Thursday, 21 January 2010


BEGINNING: Still out in the cold.

MIDDLE: The pavements of London are bleached from the sun after the snow and ice. An African lady with an enormous bosom is running for a bus she will never catch. A North African man is scattering pigeons with his erection. Everyone is talking about the weather, with its first glimmer of light, but still there is no green, nor money.

I always imagined that Armageddon would be like a tremendous global earthquake that would smash the Richter scale, from which only a chosen few would be saved, whose houses stood alone untouched amid the rubble, like haystacks on a plain.

Except such chosen ones would rue their bad luck. Having lost friends, family, foes and lovers, the spectre of the clean-up job, and the pressure of fulfilling such a historic, momentous opportunity to rid the Earth of all its filth and man-made folly, to start civilisation again almost from its roots, would surely overwhelm those survivors, who will crawl en masse into the most comforting relative corners of their houses and at least for a while, just pretend they didn’t exist.

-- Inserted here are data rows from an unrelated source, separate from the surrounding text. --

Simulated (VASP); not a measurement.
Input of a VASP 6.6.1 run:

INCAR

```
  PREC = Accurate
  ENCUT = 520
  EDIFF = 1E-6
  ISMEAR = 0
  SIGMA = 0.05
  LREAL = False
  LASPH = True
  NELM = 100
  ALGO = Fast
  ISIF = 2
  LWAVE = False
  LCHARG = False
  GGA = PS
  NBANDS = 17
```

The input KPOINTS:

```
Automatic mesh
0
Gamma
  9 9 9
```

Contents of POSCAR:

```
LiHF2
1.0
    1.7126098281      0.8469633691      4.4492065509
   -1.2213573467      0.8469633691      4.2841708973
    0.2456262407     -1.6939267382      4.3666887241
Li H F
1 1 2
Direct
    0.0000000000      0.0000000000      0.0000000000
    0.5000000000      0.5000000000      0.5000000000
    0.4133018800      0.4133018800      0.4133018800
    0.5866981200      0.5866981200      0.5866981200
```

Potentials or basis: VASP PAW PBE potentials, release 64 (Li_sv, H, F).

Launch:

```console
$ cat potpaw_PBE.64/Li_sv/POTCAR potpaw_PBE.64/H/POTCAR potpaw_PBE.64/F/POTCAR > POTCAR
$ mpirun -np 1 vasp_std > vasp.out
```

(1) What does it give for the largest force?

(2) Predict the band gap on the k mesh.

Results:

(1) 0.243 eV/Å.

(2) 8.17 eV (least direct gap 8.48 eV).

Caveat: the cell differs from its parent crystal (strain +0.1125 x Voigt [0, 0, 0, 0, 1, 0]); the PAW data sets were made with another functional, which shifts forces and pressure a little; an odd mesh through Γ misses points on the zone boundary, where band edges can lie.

There is no such thing as genius. The word gets scattered about (I could say ‘disseminated’) like the pigeons by the man with the erection (well, he didn’t really have an erection, but a rolled-up newspaper banging against his leg). Genius describes someone exceptional, whose contribution to human endeavour is singular and essential. Genius isn’t even a one-in-a-billion phenomenon; that would denote that there are six geniuses alive in the world today, and I can’t think of any, only of people who can do very well what someone before them has already done in some manner or form. Without being insensitive, maybe there are indeed six geniuses alive today, all under some sort of rubble.

Just think of being a survivor of Armageddon, alone in your untouched house. You wouldn’t be able to see out of the window for the dust. You wouldn’t want to open the door, for the dust. The longer you leave it, the more the smell of six billion corpses would discourage you from leaving your house, in inverse proportion to your diminishing food stock and increasing need for company, to see if you really are indeed the only survivor in the jungle.

END: Maybe there are geniuses and then there are artists. Geniuses possess true knowledge; artists think they do. Good artists say something right after all whilst bad artists just talk shit.